The regulations treated ADR/GDRs as securities without voting rights and thus exempt them from the applicability of the tender offer requirements on substantial acquisition. Sebi’s treatment of ADRs/GDRs as not having voting rights particularly where it gives exemptions from the applicability of the takeover regulations was wrong in principle. This is particularly perverse where the ADR/GDRs are held by the promoter group itself and they get all the rights without the obligation to make a tender offer to shareholders on large acquisitions. It mixes up the power of voting rights with its actual exercise. The amendment means that where voting rights are in fact exercised, the exemption will be removed. However, the exemption is still retained for cases where the DR holder gives up his rights to the depository. Having corrected three forths of the inappropriate law, we now need to move forward and correct this perversity as well.

Takeover regulations – new committee

SEBI has appointed a new advisory committee to advice SEBI on amendment to the takeover regulations. For sure there are many small things which need to be ironed out and couple of major issues which need closure, but here is my two bits of advice to the advisory committee, since they are seeking suggestions – please don’t change any of the numbers in the takeover regulations. Our takeover regulations have suffered totally random changes in the threshold limits of disclosure and compulsory tender offer over the years without any major changes in the philosophy – merely because one person thought that 2% was better than 5% and then another that the original 5% was better than 2%. The US law has not changed in over 40 years in their disclosure thresholds and we have been so trigger happy that we keep playing with numbers all the time, thinking we are smarter than our predecessors. Though that is possible, I’m not sure that is the case with the half dozen amendments in the regulations in the past decade. Can the committee recommend that the numbers not be changed for the next 20 years at least?

I am always amused at how the media tries to preempt other media. One media person I spoke to said that even before the chairman of the takeover advisory committee received a formal invite to chair the committee, experts were talking about what the amendments are going to be based on their recommendations. Reminds me of two media channels last month who claimed they had confirmed that the deceased chief minister of Andhra Pradesh was in fact alive after a chopper crash and people had in fact spoken to him. They wanted to be the first ones to report his survival – just in case…

15 September 2009

SEBI proposals on financial disclosures - viva short term

SEBI's advisory committee on disclosures and accounting standards has come out with several recommendations for improvement of disclosures standards of listed companies. One of the proposals is to increase the frequency of the disclosure of the balance sheet from the current annual basis to a semi annual basis. This is being recommended on the basis of:

"In the wake of the recent global financial crisis and subsequent cases of global corporations going bust, the issue of solvency and not merely the profitability of entities come to the forefront from the shareholders’ perspective. It was felt that a more frequent disclosure of the asset-liability position of companies would assist the shareholders in assessing the financial health of the companies, thereby helping them in making informed investment decisions."

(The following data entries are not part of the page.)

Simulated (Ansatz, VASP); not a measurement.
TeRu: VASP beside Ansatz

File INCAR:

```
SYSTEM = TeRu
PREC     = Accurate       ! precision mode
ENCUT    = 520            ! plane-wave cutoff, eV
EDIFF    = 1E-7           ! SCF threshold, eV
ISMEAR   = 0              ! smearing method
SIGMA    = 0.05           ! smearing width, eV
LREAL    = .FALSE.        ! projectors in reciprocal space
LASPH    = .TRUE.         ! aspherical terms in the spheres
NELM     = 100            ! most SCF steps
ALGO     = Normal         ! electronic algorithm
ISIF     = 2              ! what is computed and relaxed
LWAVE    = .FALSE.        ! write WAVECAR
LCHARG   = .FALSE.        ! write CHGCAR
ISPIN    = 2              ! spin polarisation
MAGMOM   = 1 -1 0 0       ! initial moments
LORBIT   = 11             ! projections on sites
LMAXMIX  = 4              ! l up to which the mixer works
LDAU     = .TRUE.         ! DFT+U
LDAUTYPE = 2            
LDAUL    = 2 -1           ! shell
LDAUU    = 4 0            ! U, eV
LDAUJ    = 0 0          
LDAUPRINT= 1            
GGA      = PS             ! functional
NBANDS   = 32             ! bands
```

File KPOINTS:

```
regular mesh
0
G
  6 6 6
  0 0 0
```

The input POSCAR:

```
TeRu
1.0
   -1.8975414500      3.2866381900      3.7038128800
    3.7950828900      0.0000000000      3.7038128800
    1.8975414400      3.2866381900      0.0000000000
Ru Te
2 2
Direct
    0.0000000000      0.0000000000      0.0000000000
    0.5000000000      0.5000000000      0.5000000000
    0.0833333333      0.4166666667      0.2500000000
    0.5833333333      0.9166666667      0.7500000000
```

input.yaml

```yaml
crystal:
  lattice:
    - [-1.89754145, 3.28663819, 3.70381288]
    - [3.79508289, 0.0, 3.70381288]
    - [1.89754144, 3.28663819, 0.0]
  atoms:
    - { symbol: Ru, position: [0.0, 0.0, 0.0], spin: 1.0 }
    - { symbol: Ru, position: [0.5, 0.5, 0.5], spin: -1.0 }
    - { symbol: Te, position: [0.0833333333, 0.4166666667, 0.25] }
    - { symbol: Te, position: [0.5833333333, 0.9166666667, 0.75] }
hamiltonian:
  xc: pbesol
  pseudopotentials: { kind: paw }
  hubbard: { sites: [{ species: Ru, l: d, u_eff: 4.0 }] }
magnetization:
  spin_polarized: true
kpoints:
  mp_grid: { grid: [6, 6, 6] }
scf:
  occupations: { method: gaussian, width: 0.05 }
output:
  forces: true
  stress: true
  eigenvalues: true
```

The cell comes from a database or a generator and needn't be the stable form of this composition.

I disagree with the proposal. Firstly, none of the big crisis affected entities went under because of infrequent disclosures - they went under either because of unsustainable leverage or because of hidden liabilities. Secondly, the recommendation misses the quality of disclosures and seeks to remedy the problem of poor disclosures with making the poor disclosures more frequent. I also disagree with the recommendations because we are going in towards a more and more short term view of the performance of a company. In fact, even the quarterly profitability numbers in vogue today encourage the management of a company to play the stock market game of matching predictions of profitability - losing sight of the longer term operational goals of a company. We clearly don't need to import the short term philosophy of the American markets. Finally, we all forget the substantial costs of management time spent in preparing financial disclosures, which could be instead spent on improving the operations of the company - the proposal in my opinion fails on the cost-benefit analysis. Even if Satyam came out with its balance sheet on a quarterly or half yearly basis, we would still not be addressing the problem of the poor quality of its disclosures. We will just have trash churned out more frequently. We need a better enforcement of existing disclosures through forensic accounting by the regulator (or an agency appointed by the regulator till it forms a competent cadre of such persons within).

The recommendations titled "Discussion paper on proposals relating to amendments to the Listing Agreement" can be found here.

03 September 2009

SEC blames itself - the report

I wrote this week about the report of the Inspector General of the US regulator SEC severely criticising the workings of the SEC in not uncovering the Bernie Madoff scam. The report is now public and I was impressed that such a self critical report was put up on the main page of the SEC's website.

Here is the 22 page executive summary of the report.

High Court states the law, let the SC obey

In a wonderful and rare event, the high court has shown enormous spinal righteousness in holding the correct law on right to information - that Supreme Court and other judges are not above the law and must respond to right to information (or freedom of information) requests. This was contrary to the hopeless argument of the Supreme Court judges that they were above the law. Their arguments starting with 'we are not public servants' but constitutional authorities and later expanded were severely criticised by one and all in the media. RTI Act, btw, does not apply to public servants but to public authority. The event is rare because a bench of the high court decided against the explicit arguments of the Supreme Court of the country.

This is a victory of governance and accountability over self interest. It would be a national shame if this ruling was appealed before the Supreme Court - even though the specific case of assets of judges is a gray area of RTI - as the Act itself gives an exemption based on privacy. But whether RTI Act applies to judges is a straight and simple - yes.

See here for some detailed commentary. And here for getting the full judgment (you will need to look for case No.W.P.(C) 288 of 2009). More after reading the 72 page ruling.

01 September 2009

SEC - serious about introspection

Here is some news from across two ponds. An internal review of the US Securities and Exchange Commission has resulted in a stinging report about its working with respect to the biggest fraud in the history of mankind (in dollar terms). Watch this space once the report is made public.

"The inspector general of the Securities and Exchange Commission delivered what's expected to be a stinging report late Monday on the agency’s failure to prevent or detect Bernard Madoff’s $65 billion Ponzi scheme.

SEC inspector general H. David Kotz launched an investigation into the agency’s Madoff dealings in December, shortly after federal agents arrested Madoff. Madoff, who turned himself in to the authorities, pleaded guilty in the case and is now serving a 150-year prison sentence.

In a statement issued Monday, Kotz said, “The Securities and Exchange Commission Office of Inspector General [OIG] has issued today a Report of Investigation entitled, ‘Investigation of Failure of the SEC to Uncover Bernard Madoff’s Ponzi Scheme.’ The Report of Investigation is an exhaustive summary of the investigative work that the SEC OIG has conducted over the past 8 months and has been issued directly to the Chairman of the SEC. It is a comprehensive review of the complaints issued to the SEC regarding Madoff, and the investigations and examinations that the SEC conducted of the Madoff firm. The Report is 450 pages long, and contains over 500 exhibits.”